AS ISO IEC 19795.2:2010 pdf download – Information technology—Biometric performance testing and reporting Part 2: Testing methodologies for technology and scenario evaluation
5 Overview of technology evaluations and scenario evaluations This standard addresses two types of evaluation methodologies: technology evaluations and scenario evaluations. A test report shall state whether it presents results from a technology evaluation, a scenario evaluation, or an evaluation that combines aspects of both technology and scenario evaluations. Technology evaluation is the offline evaluation of one or more algorithms for the same biometric modality using a pre-existing or specially-collected corpus of samples. The utility of technology testing stems from its separation of the human-sensor acquisition interaction and the recognition process, whose benefits include the following:
⎯ Ability to conduct full cross-comparison tests. Technology evaluation affords the possibility to use the entire testing population as claimants to the identities of all other members (i.e. impostors) and this allows estimates of false match rates to be made to on the order of one in N 2 , rather than one in N.
⎯ Ability to conduct exploratory testing. Technology evaluation can be run with no real-time output demands, and is thus well-suited to research and development. For example, the effects of algorithmic improvements, changes in run time parameters such as effort levels and configurations, or different image databases, can be measured in, essentially, a closed-loop improvement cycle.
⎯ Ability to conduct multi-instance and multi-algorithmic testing. By using common test procedures, interfaces, and metrics, technology evaluation affords the possibility to conduct repeatable evaluations of multi-instance systems (e.g. three views of a face) and multi-algorithmic (e.g. supplier A and supplier B) performance, or any combination thereof.
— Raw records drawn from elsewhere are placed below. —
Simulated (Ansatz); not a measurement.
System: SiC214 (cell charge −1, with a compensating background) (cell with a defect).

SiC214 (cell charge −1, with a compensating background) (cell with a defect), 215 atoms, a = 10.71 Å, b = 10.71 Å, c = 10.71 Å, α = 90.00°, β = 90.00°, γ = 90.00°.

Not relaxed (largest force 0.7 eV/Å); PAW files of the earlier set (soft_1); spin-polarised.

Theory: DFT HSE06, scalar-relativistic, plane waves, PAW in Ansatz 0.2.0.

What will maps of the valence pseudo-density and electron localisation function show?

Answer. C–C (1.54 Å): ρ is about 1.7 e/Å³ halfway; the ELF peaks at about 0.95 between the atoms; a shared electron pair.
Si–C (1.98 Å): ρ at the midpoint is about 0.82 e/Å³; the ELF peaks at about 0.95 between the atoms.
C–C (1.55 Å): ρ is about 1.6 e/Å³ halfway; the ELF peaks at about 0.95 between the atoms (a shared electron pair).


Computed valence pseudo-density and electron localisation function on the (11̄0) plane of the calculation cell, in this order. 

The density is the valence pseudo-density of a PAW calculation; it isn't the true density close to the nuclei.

⎯ Provided the corpus contains appropriate sample data, technology testing is potentially capable of testing all modules subsequent to the human-sensor interface, including: a quality control and feedback module(s), signal processing module(s), image fusion module(s) (for multi-modal or multi-instance biometrics), feature extraction and normalization module(s), feature-level fusion module(s), comparison score computation and fusion module(s), and score normalization module(s).
⎯ The nondeterministic aspects of the human-sensor interaction preclude true repeatability and this complicates comparative product testing. Elimination of this interaction as a factor in performance measurement allows for repeatable testing. This offline process can be repeated ad infinitum with little marginal cost.
⎯ If sample data is available, performance can be measured over very large target populations, utilizing samples acquired over a period of years.
NOTE 1 Collecting a database of samples for offline enrolment and calculation of comparison scores allows greater control over which samples and attempts are to be used in any transaction.
NOTE 2 Technology evaluation will always involve data storage for later, offline processing. However, with scenario evaluations, online transactions might be simpler for the tester
— the system is operating in its usual manner and storage of samples, although recommended, is not absolutely necessary. Scenario evaluation is the online evaluation of end-to-end system performance in a prototype or simulated application. The utility of scenario testing stems from the inclusion of human-sensor acquisition interaction in conjunction with the enrolment and recognition processes, whose benefits include the following:
⎯ Ability to gauge impact of additional attempts and transactions on system’s ability to enrol and recognize Test Subjects.
⎯ Ability to collect throughput results for enrolment and recognition trials inclusive of presentation and sample capture duration.
NOTE 3 In online evaluations, the Experimenter may decide not to retain biometric samples, reducing storage requirements and in certain cases ensuring fidelity to real-world system operations. However, retention of samples in online tests is recommended for auditing and to enable subsequent offline analysis.
NOTE 4 Testing a biometric system will involve the collection of input images or signals, which are used for biometric reference generation at enrolment and for calculation of comparison scores at later attempts. The images/signals collected can either be used immediately for an online enrolment, verification or identification attempt, or may be stored and used later for offline enrolment, verification or identification.